FREQUENTLY ASKED QUESTIONS
Below are some of the most frequently asked questions that we here on a regular basis. Should you have any other quires please don’t hesitate to ask one of our helpful butchers or alternatively send an email to Ask Our Chef on our website.
For optimum freshness use within 24 hours, the sooner it goes into the freezer the fresher it will be when you defrost it. Always defrost your meat in a fridge over night never on counter tops or sinks.

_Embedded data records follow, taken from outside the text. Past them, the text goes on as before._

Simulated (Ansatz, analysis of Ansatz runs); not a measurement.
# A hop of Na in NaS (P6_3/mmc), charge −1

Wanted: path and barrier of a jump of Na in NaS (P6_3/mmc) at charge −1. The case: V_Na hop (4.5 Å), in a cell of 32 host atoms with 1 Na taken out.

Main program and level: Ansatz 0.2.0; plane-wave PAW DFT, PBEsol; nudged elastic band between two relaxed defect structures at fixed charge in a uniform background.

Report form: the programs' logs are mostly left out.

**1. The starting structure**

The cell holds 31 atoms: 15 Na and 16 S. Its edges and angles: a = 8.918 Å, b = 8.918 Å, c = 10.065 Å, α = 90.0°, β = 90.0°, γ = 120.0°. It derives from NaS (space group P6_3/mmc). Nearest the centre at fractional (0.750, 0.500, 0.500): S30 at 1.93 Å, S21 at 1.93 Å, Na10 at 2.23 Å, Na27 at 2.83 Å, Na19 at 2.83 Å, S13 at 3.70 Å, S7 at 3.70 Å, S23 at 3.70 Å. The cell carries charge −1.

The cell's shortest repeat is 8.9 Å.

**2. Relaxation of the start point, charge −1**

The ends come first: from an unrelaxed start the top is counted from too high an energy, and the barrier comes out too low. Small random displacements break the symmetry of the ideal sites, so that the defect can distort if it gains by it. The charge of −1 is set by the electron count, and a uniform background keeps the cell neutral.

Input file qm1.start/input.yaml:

At Baa Moo Oink we have a range of cuts that are best cooked in a slow cookers for tenderness. E.g. Gravy Beef, Chuck on the Bone, Brisket, Oxtail, Shanks of Lamb, Osso Bucco, Beef Ribs & Beef Cheeks. Our knowledgeable butchers can assist you to make the best choice for your recipes.
All our sausages and a selection of our home made burgers are gluten free. We also have a variety of marinates that are gluten free. Our friendly staff will be able to assist you with your choices.
Pre heat your frying pan to get it nice and hot. Rub the steak with olive oil, salt and pepper. Never use oil in the pan as this can stew your steak. We recommend that you cut your steak about 2cm thick. Turn your steak only once. For rare steak cook for 2-3 minutes on each side, 4 minutes on each side for a medium and 5-6 minutes for a well done steak. Remove from pan and let rest for half your cooking time.
We only recommend that you refreeze your meat once it has been cooked. Always ensure that you cool your meal down in the fridge before you put in the freezer and never refreeze that meal more than once.
Maintaining the heat in your wok or frying pan is vital. Overcrowding your pan with too much meat will cause it to lose heat and your meat will stew. To avoid this, meat should be cooked in small batches and set aside. Once your vegetables are cooked, return all the meat to your stir-fry for a short time to warm through.
Take the meat from the marinade and lightly pat it with paper towel before barbecuing. This helps the meat brown well. Don’t pour marinade over the meat while it’s cooking, this makes the meat stew and causes flare-ups. To keep meat moist you can brush the meat with a little of the marinade as it cooks. Don’t brush it on the meat during the last minutes of cooking time.
We have excellent quality beef and lamb in Australia, high quality beef and lamb will cost a little more than other beef and lamb, but the eating experience is well worth the investment. To get the best value, offset your purchase of more pricey cuts with secondary cuts and use slow simmer techniques like braising to achieve the best results. Best slow simmer beef cuts: chuck, round, blade, diced skirt steak, boneless shin (gravy beef) shin bone in (osso bucco), and oxtail. Best slow simmer lamb cuts: frenched lamb shanks, diced lamb forequarter chops, neck chops, lamb topside, lamb shoulder, boned and rolled lamb shoulder. If you’re having a barbecue and you’ve got a crowd to feed the best barbecue steaks are rump, round, blade and oyster blade - they’ll taste great and are very good value for money. The steaks should not be too thin (no thinner than 2 to 3 cm) and not too thick (no thicker than 7 to 8cm) and of even thickness - not wedge shaped. Cut through any fat and membrane to the lean meat at about 3cm intervals. This stops the steak buckling as it cooks.